The committee can therefore convene for its constituent meeting as planned. Bundestag President Bärbel Bas (SPD) will open the first session, which will be open to the public, in the evening.

Accusations against Habeck and Lemke

The CDU/CSU parliamentary group in the Bundestag had requested the committee of inquiry to take a closer look at allegations in connection with the decisions on the continued operation of German nuclear power plants. The focus is on whether the two Green federal ministers Robert Habeck (Climate) and Steffi Lemke (Environment) made the decision on flimsy grounds. The opposition accuses them of not having examined the continued operation of nuclear power plants in an "open-ended" and "unbiased" manner.

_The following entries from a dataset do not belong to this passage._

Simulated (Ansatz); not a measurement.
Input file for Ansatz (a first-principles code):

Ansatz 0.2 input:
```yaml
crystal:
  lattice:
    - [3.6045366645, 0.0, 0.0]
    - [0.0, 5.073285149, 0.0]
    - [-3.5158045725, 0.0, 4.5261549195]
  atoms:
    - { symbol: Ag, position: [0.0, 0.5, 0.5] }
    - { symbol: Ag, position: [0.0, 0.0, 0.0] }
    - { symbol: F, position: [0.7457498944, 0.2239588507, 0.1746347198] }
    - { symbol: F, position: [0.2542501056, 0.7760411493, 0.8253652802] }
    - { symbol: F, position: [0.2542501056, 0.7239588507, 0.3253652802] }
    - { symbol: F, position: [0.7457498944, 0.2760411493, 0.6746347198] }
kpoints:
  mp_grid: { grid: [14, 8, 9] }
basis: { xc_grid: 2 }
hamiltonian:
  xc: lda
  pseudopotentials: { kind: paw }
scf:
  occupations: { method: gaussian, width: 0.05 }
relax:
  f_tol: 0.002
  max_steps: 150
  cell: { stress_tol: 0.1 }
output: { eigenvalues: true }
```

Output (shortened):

It is about nothing less than the question of "whether the public was deceived in the decision to shut down the last three nuclear power plants", CSU member of parliament and energy politician Andreas Lenz told the German Press Agency.

His parliamentary group will demand the necessary transparency in the investigation and clarify responsibility for the processes surrounding the nuclear phase-out. Lenz is one of the future committee members.

Following the reactor disaster in Fukushima in 2011, Germany decided to finally phase out nuclear power. Eight of the 17 nuclear power plants at the time were shut down immediately, while a phased plan applied to the remaining nine. The last three - Isar II, Emsland and Neckarwestheim II - should have been shut down on December 31, 2022 according to the Atomic Energy Act.

Due to the energy crisis caused by the Russian war of aggression against Ukraine, the government of Chancellor Olaf Scholz (SPD) decided to keep the reactors running for three and a half months longer until mid-April 2023. The Christian Democrats, as well as the Liberals, who are part of the government, wanted the plants to run for much longer.

The committee of inquiry that has now been approved is the second committee of its kind in this parliamentary term, alongside the committee on the withdrawal of troops from Afghanistan.

Committees of inquiry are regarded as the "sharpest sword of the opposition". At least a quarter of all members of the Bundestag must agree in order for them to be set up. With 195 out of a total of 733 members of the Bundestag, the CDU/CSU parliamentary group would have met the requirement even without the support of the AfD members.